In their book “Help Work to Flow”, Samantha Laing and Karen Greaves have explored their working and coaching experience to collect 40 tips, techniques and games that should allow you to work in the state of flow, this situation where you are more productive.
Each tip is clearly presented on one page, which makes the book easy to read both sequentially, or if you prefer to pick the tip that interest you the most. These tips can be applied to various situations. They are these precious little tricks or tools that can help us analyze or change our working habits so that we can have a better life. And you should not forget a quote from Peter Drucker that the authors have put in the introduction: “There is nothing so useless as doing efficiently that which should not be done at all.”
I will recommend this little book to…. everyone. These tips are not only useful in any professional activity, but I think that many of them can also be used in your personal life.
Reference: “Help Work to Flow”, Samantha Laing and Karen Greaves, 54 pages, Leanpub, http://growingagile.co.za/getflow/
Multitasking inhibits flow. One of the criteria for flow is feedback, and we only get feedback when we complete something. Instead of multitasking, try focussing on one thing at a time. Pick a task to work on and finish it before you start something else.
One tip that works well for this is to pick one person on the team to be the interruptible person for a week. Stick a sign on their chair, or at the entrance to the team area. If anyone comes into the team area, guide them to this person or have the interruptible person stand and ask how they can help. Every week alternate this role. Essentially one person will have a very disruptive week, but it will allow the rest of the team to focus and work.
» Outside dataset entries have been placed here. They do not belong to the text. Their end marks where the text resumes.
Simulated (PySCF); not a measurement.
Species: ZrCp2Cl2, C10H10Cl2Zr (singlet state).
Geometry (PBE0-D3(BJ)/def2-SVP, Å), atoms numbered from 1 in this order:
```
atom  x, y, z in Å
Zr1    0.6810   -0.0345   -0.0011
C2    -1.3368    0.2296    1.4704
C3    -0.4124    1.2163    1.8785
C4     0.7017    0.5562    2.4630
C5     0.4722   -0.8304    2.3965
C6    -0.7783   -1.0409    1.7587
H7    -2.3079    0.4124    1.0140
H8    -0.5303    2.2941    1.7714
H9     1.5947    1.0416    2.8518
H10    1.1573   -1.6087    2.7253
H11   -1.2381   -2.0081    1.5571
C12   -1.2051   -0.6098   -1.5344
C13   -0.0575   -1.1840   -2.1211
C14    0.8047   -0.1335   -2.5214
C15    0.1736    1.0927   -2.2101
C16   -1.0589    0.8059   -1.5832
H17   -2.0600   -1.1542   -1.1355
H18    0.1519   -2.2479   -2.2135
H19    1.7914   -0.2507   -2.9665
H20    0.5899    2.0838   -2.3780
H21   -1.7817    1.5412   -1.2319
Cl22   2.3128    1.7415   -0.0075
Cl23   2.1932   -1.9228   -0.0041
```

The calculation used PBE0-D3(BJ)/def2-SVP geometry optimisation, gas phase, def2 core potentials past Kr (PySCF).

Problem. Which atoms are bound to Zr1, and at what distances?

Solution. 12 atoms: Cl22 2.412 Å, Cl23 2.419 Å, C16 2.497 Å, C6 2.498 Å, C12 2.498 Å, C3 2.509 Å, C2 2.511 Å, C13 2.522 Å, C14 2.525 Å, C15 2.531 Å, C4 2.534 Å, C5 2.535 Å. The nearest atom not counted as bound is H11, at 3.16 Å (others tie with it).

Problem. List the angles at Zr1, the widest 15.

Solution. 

This brain dump is more than just a to do list. It’s everything on your mind, from the shopping list to work tasks to calling a friend to arrange dinner at some point. The exercise of writing things down helps you worry less about them. You have now freed up some mind space to enable flow.
Keep a sheet of paper next to you, and each time you are interrupted by something write it down. At the end of the week, see if you can notice any patterns. If the same thing keeps interrupting you, find a way to deal with it that will prevent it from interrupting you in the future.